Can stable memory used as a virtual filesystem

As we know, stable memory will keep preserve during canister update. So why not use them as a file system? I wonder if anyone is working on or have implemented libc wasi file apis. That will allow most current C/C++ projects can compile to IC without much modify.

Something like GitHub - rafalh/rust-fatfs: A FAT filesystem library implemented in Rust. should be rather simple to port to the IC. I am not sure how much modification it takes to make use existing libraries’s use of the file system go through such a library.

2 Likes

Progress is being made on writing a file-system as ext4-like on ic using stable memory.

A couple of questions/comments:

  • The read/write base semantics on stable memory do not return errors. If on one replica an error happens on a write; but the error is swallowed, the following reads will be in-consistent from that replica visa-ve other replicas. Is the assumption that a write will ALWAYS succeed valid in real life?
pub fn stable_read(offset: u32, buf: &mut [u8])
pub fn stable_write(offset: u32, buf: &[u8])
  • The stable_read/stable_write semantics seem to indicate that there is no advantage on bunching writes/reads close together (i.e. the extents in i-node can span multiple blocks without a appreciable performance penality). Is this a correct assumption?
  • Because we cannot rely on certain ‘local’ aspects of the replica (main one being time), the time element of a ext4 file-system is not currently being modeled.
1 Like
  • I am not sure what kind of errors you expect. Execution is always deterministic, so when programming on a canister, you don’t have to worry about what happens on one replica vs. another one. So the assumption is valid.

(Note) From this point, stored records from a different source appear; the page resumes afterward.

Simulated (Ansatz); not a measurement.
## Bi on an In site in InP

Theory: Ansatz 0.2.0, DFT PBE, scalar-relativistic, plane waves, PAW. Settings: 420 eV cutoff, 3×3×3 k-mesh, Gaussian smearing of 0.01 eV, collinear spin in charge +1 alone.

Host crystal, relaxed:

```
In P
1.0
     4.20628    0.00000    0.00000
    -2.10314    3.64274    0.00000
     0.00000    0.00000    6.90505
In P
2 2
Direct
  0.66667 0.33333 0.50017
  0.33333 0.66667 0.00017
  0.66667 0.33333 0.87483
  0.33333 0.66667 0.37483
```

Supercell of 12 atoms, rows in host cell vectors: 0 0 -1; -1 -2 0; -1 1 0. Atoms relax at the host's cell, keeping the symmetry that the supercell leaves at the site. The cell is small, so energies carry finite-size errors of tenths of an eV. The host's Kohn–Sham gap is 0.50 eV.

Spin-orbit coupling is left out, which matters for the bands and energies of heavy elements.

  • Semantics usually don’t say much about performance. At some point, the instruction counting for stable memory access may make certain access patterns cheaper. For now, don’t worry about it. Or if you do want to worry, assume that locality within a 64k pages is beneficial.

  • You can use ic0.time to get a suitable timestamp (but careful, don’t assume it to be_strictly_ monotonous – but that should be the same for a system clock with low resolution)

Thanks! On the

SInce the write has to physically persist somewhere(ssd, spinning disk, ram memory), I thought it is possible for that write to fail due to physical nature of any memory. Further since the same write is seen by multiple replicas , that execution path may not be exactly deterministic in the sense that one replica might report a failure. How is this physical error, then , handled if it is an impossibility?

Just a wild guess, but I’m guessing any errors with physical persistence and errors that appear on one replica but not another are handled by the IC consensus protocol and therefore abstracted away from the IC system client.

1 Like

Indeed…but there’s no way that detect that flaw ( and therefore no way to repair ). If your hypothesis is correct, the flawed replica for that query path is forever shunned by consensus. Over time then, the other writes will fail in other replicas.

Typically without complete lock-step determinism , in face of physical reality (like hard disks actually failing), there are workarounds…like hotswapping a hard disk with read-repair in a system like Apache Cassandra.

In this case , unless i am reading the ic stable memory spec wrongly or there are other clever hardware sync-ups behind the scene, the fs is forbidden to repair (repair with what?) even if it sees an error.

Edit: perhaps the only way would be to store multiple copies of data blocks on the same replica; but that again would break the deterministic model…i.e. the code would just execute on the replica which needed the repair and not all replicas.

Oh, I’m sure the IC tracks which nodes have failed disks, and if they remain failed the node provider will face reduced rewards. After all, there’s an SLA that’s enforced on-chain (I think).